Vietnam? What was he doing there? He “became friends with Diem
and flew around the country with him” — another untold story.
What took him to the Congo? He did tell a long story about that.
“I predicted the arrest and execution of Patrice Lumumba two months
before it happened,” Arnold told me. Then he told friends at the
American embassy what he had heard and they said, “Gee, where did
you get that?”
“My boys in the trade unions,” Arnold confided to me. “At that
time the trade unions were the best-informed people, outside the
real holders of the secrets.”
In Ghana? He went there to write something after Nkrumah’s
overthrow, stopping off in Geneva to hear the trade-union angle.
Arnold was given a villa in Accra vacated by the East Germans.
Ghana at that stage “might just as well have been a Soviet
province,” he said. The Soviet ambassador was known as the vice
president.
“I loathed Nkrumah,” Arnold said. But he threw him a sidelong
glance of sympathy because Nkrumah was naïve enough to believe all
the batty things liberals were saying. “That’s a story in itself —
the great discovery of Africa by American intellectuals.” I was
looking forward to his tirade, but then he distracted me: “There
are things I cannot talk about to this day, about how Nkrumah was
ousted.”
“How was he?”
“Can’t talk about it. I am honor bound not to. And I simply will
not.” Nor did he.
A NEW DEALER IN THE 1930s, Arnold was a Kennedy Democrat by
1960. Along with Meany, Arnold shows up with JFK in Berlin, and is
offered the job of assistant secretary of labor. But he turned it
down. “In government you have to keep your mouth shut and bow your
head.” Daniel P. Moynihan accepted the job.
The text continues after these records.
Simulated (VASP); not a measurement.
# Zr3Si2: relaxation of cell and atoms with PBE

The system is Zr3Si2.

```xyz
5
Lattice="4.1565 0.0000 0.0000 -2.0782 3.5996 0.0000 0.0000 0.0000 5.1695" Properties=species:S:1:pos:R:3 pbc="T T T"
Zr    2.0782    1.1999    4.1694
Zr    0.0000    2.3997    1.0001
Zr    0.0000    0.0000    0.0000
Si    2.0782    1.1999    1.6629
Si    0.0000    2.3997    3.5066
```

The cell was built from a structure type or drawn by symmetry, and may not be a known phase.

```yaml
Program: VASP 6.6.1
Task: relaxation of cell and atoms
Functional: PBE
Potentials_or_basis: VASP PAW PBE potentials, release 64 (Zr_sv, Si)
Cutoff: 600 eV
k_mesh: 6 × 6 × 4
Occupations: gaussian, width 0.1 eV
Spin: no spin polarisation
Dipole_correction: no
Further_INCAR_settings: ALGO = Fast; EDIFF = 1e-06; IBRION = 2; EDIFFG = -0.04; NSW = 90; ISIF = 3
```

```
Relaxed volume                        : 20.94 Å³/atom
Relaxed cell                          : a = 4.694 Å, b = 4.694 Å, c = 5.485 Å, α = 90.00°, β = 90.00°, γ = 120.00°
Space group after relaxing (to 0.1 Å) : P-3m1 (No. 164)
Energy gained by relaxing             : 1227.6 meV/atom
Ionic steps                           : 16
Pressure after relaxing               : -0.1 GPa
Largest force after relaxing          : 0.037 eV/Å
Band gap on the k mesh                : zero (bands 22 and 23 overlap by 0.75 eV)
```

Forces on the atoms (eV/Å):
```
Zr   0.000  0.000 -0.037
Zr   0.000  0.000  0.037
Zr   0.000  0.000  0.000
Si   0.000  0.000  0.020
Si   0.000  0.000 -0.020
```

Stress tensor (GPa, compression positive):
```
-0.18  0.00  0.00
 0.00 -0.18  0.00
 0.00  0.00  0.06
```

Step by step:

Later, Arnold became an honorary member of the Reactionaries
Luncheon Club in London, along with Kingsley Amis, Colin Welch,
Anthony Powell, Robert Conquest, and others. They met weekly at
Bertorelli’s near Whitehall. Arnold was doing research for his
Ph.D. — something to do with Tory politics. He lived in Chelsea.
His surroundings were always stylish.
Meanwhile there had been a “messy” first marriage to a pianist,
“trouble in splitsville,” and a mysterious walk-on role for Walter
Winchell, the influential gossip columnist who knew something
important about the divorce that Arnold refused to discuss.
Arnold regrets missing “the adventure” of World War II. He had
learned to fly and had become a good friend of Herbert Dargue, the
commander of Mitchel Field on Long Island. Arnold, then 28, wanted
to join the Army Air Force and Dargue was smoothing over the age
problem when he was killed in a plane crash. Then Arnold was turned
down as a Marine combat correspondent. On the day he was drafted, a
new regulation exempted men with two children, which by then he
had.
Later he co-piloted a Cessna 310 across the Atlantic, New York
to Brussels —a “terrific adventure for him,” said Carroll
Beichman, his second wife. She was married to Arnold for almost 60
years and they lived mostly in British Columbia. “Flying small
aircraft was a major passion for him and he did it whenever he
could,” she said.
Arnold meant it about missing the “adventure” of war. What he
really wanted was an adventurous life and he had one. He was shot
at in Yemen, Algeria, and Vietnam. I regret his unwritten memoirs,
which could have been told as pure adventures rather than as
anti-Communist parry and thrust. But of course living them was
enough, and making them as enjoyable to read as they were to listen
to would have been difficult indeed.